I’ve written before about my “special” bookshelf, which holds those books that have made me want to read them over and again. I restrict that shelf to 20 volumes. To add a new book I must remove one of the others. Yes, that can be troubling.
My new addition is Samuel Eliot Morison’s “The Great Explorers; The European Discovery of America.” It’s an abridgement of two previous volumes, one devoted to the northern voyages and the other to the southern ones. It’s also Morison’s last effort. He died in 1976. My copy is a paperback edition, published in 1986. Used.
Morison was a noted maritime historian, a Rear Admiral in the Naval Reserve, an accomplished sailor. His passion was the adventures of those seaman who set out into the unknown. Not satisfied with scholarly research, Morison sailed the routes for himself. He became the authority on Christopher Columbus.
“The Great Explorers” is told in detail – their ships, their lives aboard, their passions and their rewards, the political milieu in which they lived. The book is well supplied with illustrations, old and recent. It is an example of historical scholarship at its finest.
What struck a chord with me, was a comment in the introduction. Morison writes:
“But it has fallen to my lot, working on this subject, to have read some of the most tiresome historical literature in existence. Young men seeking academic promotion, old men seeking publicity, neither one nor the other knowing the subject in depth, write worthless articles, and the so-called learned journals are altogether too hospitable to these effusions.”
That made me wince. In my career as a scientist I’ve published on some rather worthless or trivial subjects. And may do so again, I fear.

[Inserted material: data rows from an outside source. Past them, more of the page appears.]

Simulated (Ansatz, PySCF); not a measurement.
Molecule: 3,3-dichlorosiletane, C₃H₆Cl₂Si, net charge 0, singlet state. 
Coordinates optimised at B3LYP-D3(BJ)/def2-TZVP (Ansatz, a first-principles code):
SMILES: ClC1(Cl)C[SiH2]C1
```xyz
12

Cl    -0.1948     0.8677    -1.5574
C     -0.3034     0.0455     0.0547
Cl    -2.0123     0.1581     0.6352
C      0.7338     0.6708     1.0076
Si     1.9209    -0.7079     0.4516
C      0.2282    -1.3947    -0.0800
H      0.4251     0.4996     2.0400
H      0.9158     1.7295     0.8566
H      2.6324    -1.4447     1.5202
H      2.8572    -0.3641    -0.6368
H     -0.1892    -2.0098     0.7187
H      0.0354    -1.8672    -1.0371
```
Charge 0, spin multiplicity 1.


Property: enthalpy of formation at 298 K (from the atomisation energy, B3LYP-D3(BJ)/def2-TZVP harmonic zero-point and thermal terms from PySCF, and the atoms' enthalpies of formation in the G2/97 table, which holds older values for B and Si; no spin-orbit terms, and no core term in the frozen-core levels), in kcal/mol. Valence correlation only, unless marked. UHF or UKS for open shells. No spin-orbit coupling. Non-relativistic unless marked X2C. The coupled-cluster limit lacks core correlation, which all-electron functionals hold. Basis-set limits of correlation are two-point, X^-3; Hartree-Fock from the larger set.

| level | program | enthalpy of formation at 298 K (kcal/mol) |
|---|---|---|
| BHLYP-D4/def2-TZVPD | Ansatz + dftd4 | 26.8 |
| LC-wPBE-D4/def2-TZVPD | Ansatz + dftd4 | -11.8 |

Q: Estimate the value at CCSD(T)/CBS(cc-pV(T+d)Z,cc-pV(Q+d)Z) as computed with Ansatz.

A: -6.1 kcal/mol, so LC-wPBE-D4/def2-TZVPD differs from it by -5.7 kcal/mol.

And it made me wonder – what would Morison have made of the internet? Would he find it of value in his research? Would he cringe at historical or scientific information couched in political frameworks?
Read The Great Explorers for enjoyment. Sail the Atlantic with Morison. See the world through his eyes.
Dac Crossley
August 25, 2013.
“Reading is the sole means by which we slip, involuntarily, often helplessly, into another’s skin, another’s voice, another’s soul.” – Joyce Carol Oates.